“Congratulations, you’ve been accepted into the Class of 2021! Prepare for a challenging year ahead, which includes losing your virginity to a rapist.”
Under normal circumstances, your everyday college acceptance letter wouldn’t include that second sentence. But, that’s one of several jarring statements presented in an online campaign titled, “Don’t Accept Rape”, which last week released a series of six videos titled “The Unacceptable Acceptance Letters.”
These videos all follow the same structure: a prospective college student is shown receiving a letter of acceptance from a university he or she is very keen on attending, then reading the letter out loud amid slightly exaggerated excitement. However, several lines in, the student begins reading off all kinds of frightening statistics about sexual assault on college campuses. After several minutes, the video abruptly ends with the statements, “1 in 5 women are sexually assaulted in college,” “If they accept you, don’t accept this” and “Demand accountability from your college”.
These videos are clearly aimed at raising awareness of the issue of sexual assault that many college campuses, including UCLA’s, are plagued with.
But it’s not as though students and administrators are unaware of the issue of sexual assault. Considering the sexual assault information sessions during freshman orientation and the online courses we’re required and advised to complete, people become, at the very least, remotely conscious of the idea of sexual assault on campus being a major problem. Because of this, generic awareness campaigns such as “The Unacceptable Acceptance Letters,” which reiterate many of the same messages, often only marginally increase awareness, but don’t necessarily inspire action.
Hence, awareness campaigns alone cannot bring about the reforms needed to address the institutional issue that is sexual assault; rather, it is only through emphasizing a specific call to action that targets administrators and students alike that these awareness campaigns can truly effect tangible change.
The need for institutional-level change to address the sexual assault problem is shown, for instance, by a special report by the U.S. Department of Justice, which found that for the period from 1995 to 2013, only 16 percent of female college students who were victims of rape and sexual assault received assistance from a victim services agency.

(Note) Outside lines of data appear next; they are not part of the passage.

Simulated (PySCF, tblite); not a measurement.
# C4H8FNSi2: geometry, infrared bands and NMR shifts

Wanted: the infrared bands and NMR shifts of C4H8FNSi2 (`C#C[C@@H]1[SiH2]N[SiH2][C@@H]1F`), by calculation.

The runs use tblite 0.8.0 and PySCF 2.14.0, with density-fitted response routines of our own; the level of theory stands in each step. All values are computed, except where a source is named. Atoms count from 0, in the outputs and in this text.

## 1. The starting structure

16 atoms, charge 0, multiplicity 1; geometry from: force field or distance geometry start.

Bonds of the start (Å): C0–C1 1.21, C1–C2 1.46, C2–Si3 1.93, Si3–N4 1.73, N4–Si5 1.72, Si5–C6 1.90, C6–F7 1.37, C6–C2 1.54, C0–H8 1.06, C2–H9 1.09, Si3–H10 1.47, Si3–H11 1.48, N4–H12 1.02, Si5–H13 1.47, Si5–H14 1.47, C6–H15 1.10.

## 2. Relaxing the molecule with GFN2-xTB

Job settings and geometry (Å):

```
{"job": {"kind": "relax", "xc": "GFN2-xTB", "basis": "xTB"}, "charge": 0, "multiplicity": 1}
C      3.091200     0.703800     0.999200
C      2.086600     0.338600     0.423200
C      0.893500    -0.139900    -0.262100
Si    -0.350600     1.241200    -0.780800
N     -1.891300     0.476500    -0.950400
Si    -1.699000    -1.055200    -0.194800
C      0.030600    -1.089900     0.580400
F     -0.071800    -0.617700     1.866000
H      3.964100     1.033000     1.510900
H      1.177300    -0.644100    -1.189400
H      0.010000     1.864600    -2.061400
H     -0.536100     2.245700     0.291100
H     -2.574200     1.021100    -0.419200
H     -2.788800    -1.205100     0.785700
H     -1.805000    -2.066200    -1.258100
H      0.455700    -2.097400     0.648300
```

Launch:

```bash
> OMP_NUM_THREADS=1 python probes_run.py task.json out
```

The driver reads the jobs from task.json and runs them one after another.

More locally, one need only reflect on the UCLA administration’s recent mishandling of history professor Gabriel Piterberg’s punishment for allegedly assaulting two graduate students – a punishment that consisted of little beyond a one-quarter suspension, a $3,000 fine and participation in a sexual harassment training session – to understand how sexual assault is largely an administrative problem – that’s precisely why progressive efforts by students and administrators have targeted administrative policies and procedures.
However, despite this fact, “The Unacceptable Acceptance Letters” aims mostly to describe the nature of the sexual assault problem in an effort to increase awareness, even though the issue isn’t that students lack knowledge of the problem, but that more of them need to be encouraged to take action. And because of this lopsided focus, the videos and other campaigns of the like, are only able to toss in several generic statements about how people should not accept the sexual assault status quo.
What’s missing with these purely awareness based campaigns is a call for definitive action, be that for particular Title IX procedural changes or sexual assault educational requirements for faculty. Through advocating for these specific reforms, awareness campaigns can not only portray the gravity of the problem at hand, but also provide a tangible solution, which is much easier to rally behind than a vague statement urging people to disapprove of rape culture on campus.
For example, Bruin Consent Coalition, a student organization committed to bringing about effective bystander intervention and increased access to university resources that support survivors of sexual assault, has been able to effect notable change by raising awareness and calling for specific actions. According to Chrissy Keenan, one of its co-directors, through conducting presentations at the Campus Assault Resources and Education office, while also working closely with the UC President’s Task Force on Preventing and Responding to Sexual Violence and Sexual Assault, the organization was able to help create a CARE office and a CARE advocate on each UC campus – a significant achievement, to say the least.
Of course, one could argue that awareness campaigns are different from these sorts of solution-oriented campaigns and will continue to play a notable role in the fight against sexual assault on college campuses by exposing incoming students to the issue. In fact, “The Unacceptable Acceptance Letters” does a very good job of raising awareness about the issue of sexual assault through effectively grabbing people’s attention. However, because of its lack of definitiveness in the action it’s advocating for, the campaign falls short in accomplishing what it set out to do – to encourage students to question rape culture on college campuses.
Ultimately, awareness campaigns such as “Don’t Accept Rape,” which asks people to keep colleges accountable, but don’t say what exactly to keep them accountable for, often times do little more than place images and statistics at the back of our minds and occasionally have us think about them. But, with an issue such as sexual assault, which requires diligence and a constant push for change, sporadic pondering won’t cut it; specific action is needed.